If six coins are flipped, there are a total of 64 (or 2^6) possible outcomes. Let’s count the number of “successes” — outcomes in which no two adjacent people will stand. We’ll have successes when 0, 1, 2, or 3 people flip heads. If 4, 5, or 6 flip heads it’s guaranteed that two adjacent people will stand.

Let’s count the successes for each number of heads:

0 heads flipped – There is **1** way for this to happen (TTTTTT) and it is a success.

1 heads flipped – There are **6 **ways for this to happen (HTTTTT, THTTTT, TTHTTT, TTTHTT, TTTTHT, TTTTTH) and all of them are successes.

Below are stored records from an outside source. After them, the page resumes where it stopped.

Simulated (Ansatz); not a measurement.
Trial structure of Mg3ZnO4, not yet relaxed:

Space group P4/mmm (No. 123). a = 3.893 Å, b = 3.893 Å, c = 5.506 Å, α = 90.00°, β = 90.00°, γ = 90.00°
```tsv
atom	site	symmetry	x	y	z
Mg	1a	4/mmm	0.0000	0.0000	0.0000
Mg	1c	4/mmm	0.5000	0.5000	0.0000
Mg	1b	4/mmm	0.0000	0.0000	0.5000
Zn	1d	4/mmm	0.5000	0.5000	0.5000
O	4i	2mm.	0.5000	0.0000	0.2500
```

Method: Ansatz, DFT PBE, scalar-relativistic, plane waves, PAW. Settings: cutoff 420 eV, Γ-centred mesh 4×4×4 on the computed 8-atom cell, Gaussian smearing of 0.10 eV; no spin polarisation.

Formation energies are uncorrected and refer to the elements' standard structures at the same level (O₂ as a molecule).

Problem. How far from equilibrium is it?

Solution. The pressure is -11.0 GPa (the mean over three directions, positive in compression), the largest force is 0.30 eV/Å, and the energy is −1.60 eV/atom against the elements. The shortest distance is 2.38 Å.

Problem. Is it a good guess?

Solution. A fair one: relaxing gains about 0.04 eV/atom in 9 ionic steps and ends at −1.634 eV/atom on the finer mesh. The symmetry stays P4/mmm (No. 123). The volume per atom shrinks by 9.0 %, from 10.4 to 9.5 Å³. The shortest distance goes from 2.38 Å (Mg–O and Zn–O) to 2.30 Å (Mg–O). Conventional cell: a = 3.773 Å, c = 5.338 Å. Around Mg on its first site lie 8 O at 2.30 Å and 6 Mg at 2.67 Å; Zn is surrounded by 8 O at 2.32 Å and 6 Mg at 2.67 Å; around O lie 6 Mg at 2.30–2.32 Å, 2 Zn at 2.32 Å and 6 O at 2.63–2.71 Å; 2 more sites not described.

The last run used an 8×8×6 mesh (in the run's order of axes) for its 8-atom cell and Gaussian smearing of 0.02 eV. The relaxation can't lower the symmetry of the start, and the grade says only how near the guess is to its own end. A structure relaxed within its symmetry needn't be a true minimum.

2 heads flipped – If there are 6 people and 2 flip heads, then there are 6 people who could flip the first head and 5 people who could flip the second head, giving 6*5 or 30 possible pairings. This must be divided by 2 because the order doesn’t matter (Bob and Mary is the same as Mary and Bob). So, there are 15 ways for 2 heads to be flipped. It’ll be a success unless the people are adjacent. There are 6 ways that they could be adjacent (HHTTTT, THHTTT, TTHHTT, TTTHHT, TTTTHH, HTTTTH), leaving us with **9** successes.

3 heads flipped – For this to be a success, every other person must flip heads. There are only **2** ways for this to happen (HTHTHT, THTHTH).

Let’s add them up! 1 + 6 + 9 + 2 = 18. So the probability is 18/64, about 28%, that no two adjacent people will stand. Woo!